Designing and Developing Digital Outcomes (DDDO)
Designing and Developing Digital outcomes supports students to create solutions to problems where the outcome is something that can be stored digitally.
In this area, students understand that digital applications and systems are created for humans by humans. They develop increasingly sophisticated understandings and skills for designing and producing quality, fit-for-purpose, digital outcomes.
Students develop an understanding of:
How to use a range of applications
How to create, manipulate, store, send and use different types of files
The impact of digital technologies of people and societies.
Ethical use of files and technologies
How to create a digital outcome that is fit for purpose.
Early learning in this area involves:
Teacher-led activities, creating digital outcomes to meet technological challenges
An understanding of digital devices, how they work, and the human role in the devices' creation and programming.
Learning how to use some applications to create their outcomes.
Intermediate aged ākonga are using an increasing number of applications, and making some of their own decisions about the design and development process.
In years 9 & 10 students are able to follow a defined design process independently. They independently choose applications to create outcomes, and can explain the key features behind why they chose them. They're developing an understanding of ethics, appropriate use and are becoming critical consumers of digital information.
Getting up to speed with Digital Outcomes
What is computational thinking?
The best resources for getting up to speed are on the Kia Takatū ā-Matihiko website. There are a series of pīkau/toolkits focusing on many aspects of deigning and developing digital outcomes. They are well explained, engaging and specifically tailored to the NZ curriculum and our context here in Aotearoa.
Toolkits take 45–60 minutes to complete, and don't have to be completed in any particular order (although some of the knowledge does build from pīkau to pīkau).

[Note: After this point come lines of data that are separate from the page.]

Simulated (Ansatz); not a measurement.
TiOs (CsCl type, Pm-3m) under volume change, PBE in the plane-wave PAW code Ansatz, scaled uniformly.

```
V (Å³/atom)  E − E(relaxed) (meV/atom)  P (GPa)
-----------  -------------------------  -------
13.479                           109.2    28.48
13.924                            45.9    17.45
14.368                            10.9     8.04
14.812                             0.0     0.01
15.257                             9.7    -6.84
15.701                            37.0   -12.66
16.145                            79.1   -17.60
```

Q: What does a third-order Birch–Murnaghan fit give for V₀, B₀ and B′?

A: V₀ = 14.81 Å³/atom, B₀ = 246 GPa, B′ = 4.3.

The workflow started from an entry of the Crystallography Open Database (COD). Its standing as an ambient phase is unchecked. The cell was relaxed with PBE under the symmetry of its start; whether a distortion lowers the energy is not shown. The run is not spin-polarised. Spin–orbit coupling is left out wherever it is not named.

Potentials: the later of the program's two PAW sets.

Other places to get information and resources are:
Technology Online: Official support for the Technology learning area. The progress outcomes, exemplars and snapshots are all available.
Enabling e-Learning: Information and links to resources, as well as stories of practice. Well worth an explore.
The importance of digital fluency: DDDO cannot be taught in an unplugged environment. It's important for teachers to be confident using some applications, and comfortable with their ākonga wanting to explore and find different solutions to the technological challenges they are set.